Cash has always been king; but what used to be considered enough cash in hand has now changed dramatically. Hard decisions have had to be made. Where possible, payments have been deferred and working capital scrutinised. But beyond these immediate actions, CFOs need to understand how their choices will change patterns of working capital in the future, and quickly decide how best to manage them in the long-term. The goal is to build resilience without losing agility.
Balance and resilience
Following any initial cost-cutting, CFOs should focus on putting resilience at the centre of their strategy. The first step is to look closely at their cost base, to properly understand how cost, productivity, and prioritisation take shape across the business. This is evidenced with 86% of CFOs still plan to implement cost containment measures. Identifying the insights required will require the CFO to be able to access information from across the front and back office. This means working more closely with every department to make accurate, joined up decisions, taking advantage of data sharing and collaboration.
When deciding where to reduce costs further costs, such insights will aid better decision-making. They will also help to secure the backing of colleagues when deciding how vital remaining expenditures are. Crucially, this approach needs to balance cost reduction against the potential impact on business performance as CFOs look to build much-needed resilience into their business’ financial strategy.
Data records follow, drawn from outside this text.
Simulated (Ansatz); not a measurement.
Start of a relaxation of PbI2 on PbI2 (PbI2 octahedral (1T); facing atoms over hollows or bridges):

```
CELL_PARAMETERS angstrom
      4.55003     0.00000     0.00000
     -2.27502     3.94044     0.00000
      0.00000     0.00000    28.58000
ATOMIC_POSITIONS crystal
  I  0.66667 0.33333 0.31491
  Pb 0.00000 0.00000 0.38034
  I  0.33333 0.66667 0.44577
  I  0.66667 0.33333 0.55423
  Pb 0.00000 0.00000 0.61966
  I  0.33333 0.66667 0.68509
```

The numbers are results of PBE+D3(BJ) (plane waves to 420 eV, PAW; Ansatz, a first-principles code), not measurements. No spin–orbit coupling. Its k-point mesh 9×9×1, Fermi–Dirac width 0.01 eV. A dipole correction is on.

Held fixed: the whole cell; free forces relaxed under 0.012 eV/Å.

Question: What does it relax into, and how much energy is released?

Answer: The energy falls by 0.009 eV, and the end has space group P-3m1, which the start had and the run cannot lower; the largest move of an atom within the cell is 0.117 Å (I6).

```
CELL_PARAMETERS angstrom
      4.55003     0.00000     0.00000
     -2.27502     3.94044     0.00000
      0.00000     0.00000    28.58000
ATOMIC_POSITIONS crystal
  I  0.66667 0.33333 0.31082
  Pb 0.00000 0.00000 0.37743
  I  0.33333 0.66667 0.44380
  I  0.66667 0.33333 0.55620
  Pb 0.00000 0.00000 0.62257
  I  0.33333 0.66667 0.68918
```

One example of building resilience is a reprisal of buffer reserves: for example, having three months of cash reserves available, or establishing stock levels that can sustain operations for periods of disruption. CFOs need to preserve continuity as much as possible – but they also need to plan more for the unpredictable. Conducting speedy impact analysis and scenario planning will help to create this resilience, by addressing current needs as well as exploring potential future black swan situations.
One area in which we will likely see more investment initially, rather than cost-cutting, is the supply chain. The fate of some high street retailers at the start of this crisis highlights how profitable organisations can quickly suffer due to the cashflow hit. Greater understanding of, and collaboration with supply chain operations would help mitigate this. We explore the impact of investing more in the supply chain here, but it’s clear that considered investment is key to mitigating future exposure.
The CFO front and centre
To stay afloat in difficult times, continuous scenario planning and modelling should be a priority. This requires more accessible data that provides the CFO with the insights to model potential outcomes and ensure agility. The CFO is in a unique position, with intelligent insights into the costs and values of every department. For this reason, they can’t be afraid to be a catalyst for real change – immediate changes to their cost base, the resulting operational changes, and especially changes to the way business is run and structured in the future.
Cost-cutting might be inevitable to shore up the sustainability of the company, and it will be the CFO making these decisions. In doing so, it’s just as important to also think ahead. They need to guard the bottom line, to create resilience now and for the future.